Wednesday, January 21, 2004

Demand For Engineers Rising Fast In U.S.

Yep, this is an actual headline. Why do I sound surprised? Oh, maybe because so many IT people are either unemployed or underemployed these days. I guess my point is, what could possibly be the point of this article? Its text is as confusing as its headline. Some of these pseudo-industry/trade/lobby/gubment-type groups are so shady. Somewhere in the mix of this article's mixed messages is a theme that the U.S. must train high tech workers here, at home, in the U.S., and then keep them here, to work, to make stuff, and something or other. Here is one theme-type passage:

If the U.S. is to maintain its global leadership, it must ramp up its science, mathematics and engineering training, these groups say.

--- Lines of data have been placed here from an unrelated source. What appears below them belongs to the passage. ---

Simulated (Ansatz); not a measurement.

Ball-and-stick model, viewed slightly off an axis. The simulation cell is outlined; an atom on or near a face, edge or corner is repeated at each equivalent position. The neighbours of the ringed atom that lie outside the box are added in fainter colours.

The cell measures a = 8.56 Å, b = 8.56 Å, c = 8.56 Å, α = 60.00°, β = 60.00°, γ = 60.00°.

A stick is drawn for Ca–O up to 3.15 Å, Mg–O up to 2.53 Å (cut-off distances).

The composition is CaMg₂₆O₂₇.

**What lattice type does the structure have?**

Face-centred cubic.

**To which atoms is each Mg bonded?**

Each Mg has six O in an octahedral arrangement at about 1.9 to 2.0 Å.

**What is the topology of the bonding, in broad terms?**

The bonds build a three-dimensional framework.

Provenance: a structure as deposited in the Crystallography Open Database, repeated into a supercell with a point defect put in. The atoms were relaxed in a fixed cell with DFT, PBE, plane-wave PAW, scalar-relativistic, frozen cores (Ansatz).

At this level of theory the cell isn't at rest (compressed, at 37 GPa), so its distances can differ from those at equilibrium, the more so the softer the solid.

OK - global leadership sounds good to me, I guess. Here's another:

"Having a well-trained and well-equipped science and engineering work force is the basis for our economic well-being," he [Joseph Miller, CTO at Corning, Inc.] said.

Ummm....ok. I don't know - it's a rehash of everything we know about the high tech industry in the U.S. for the past several years. It's everything and nothing at the same time - and the title of the article? Demand For Engineers Rising Fast In U.S. OK, since the overall message of the article is FUBAR, let's just start with the one assertion made by this dubious title. Where is the evidence of 'demand rising'?

Also, the Bureau of Labor Statistics says demand for science and engineering workers will increase three times faster than all job categories this decade. Eighty-six percent of those jobs - 2.2 million - will be in the computer field.

OK - now we're getting somewhere. Let's just say we take this statistical fact at face value and move on. But, as soon as we're ready to give the benefit of the doubt to the author of this awful piece, we read this:

Yet unemployment in engineering occupations rose in the third quarter of 2003, say BLS data. The unemployment rate was 6.7%, up from 6.4% in the second quarter and five times higher than it was in 2000.

Hmmmmmm. Well, what's one data point? Besides, there must be a reason for this obviously-faulty data point:

For starters, the BLS (Bureau of Labor Statistics) was wrong the last time it projected job demand for engineers. The BLS updates its job forecast every two years. The last time it made projections, "it was way off," said [George] McClure. "Their crystal ball isn't much better than the rest of ours."

Hmmmmmm. Way off. Crystal ball. Well, ok, whatever. Let's move on. We're not making much progress here. We don't know why the mis-prediction was mis-predicted, or how it was supposedly not mis-predicted this time. Nor do we know how other confusing tidbits of information strewn throughout the article - like the increasing fluidity of the high tech labor markets - might affect future mis-predictions. But, let's move on. I feel we're building a case for something here. Soon. I swear.

To be sure, these are still tough times in tech. Despite the recent increase in U.S. employment overall, the tech industry is still losing jobs - down 3.9% in November.

Doh! I'm trying to find a data point to support my article's title, damn it! All in all, a perfectly horrific article from the Investor's Business Daily. I'm fairly used to seeing the IT industry trade rags printing all sorts of rosy job forecast data to pimp the H1-B high tech worker/visa program, so this type of article is not surprising in its duplicity, but it is surprising in its inabilility to must a clear message. Is there an audience for this article? Who? Maybe it'll show up in someone's research report? Someone who used Lexis-Nexis to search all the titles of news articles in the past year for keywords 'demand, rising, engineers' so it can be thrown into some bogus research report for an IT lobby group? I don't know - sounds like a lot of effort to me.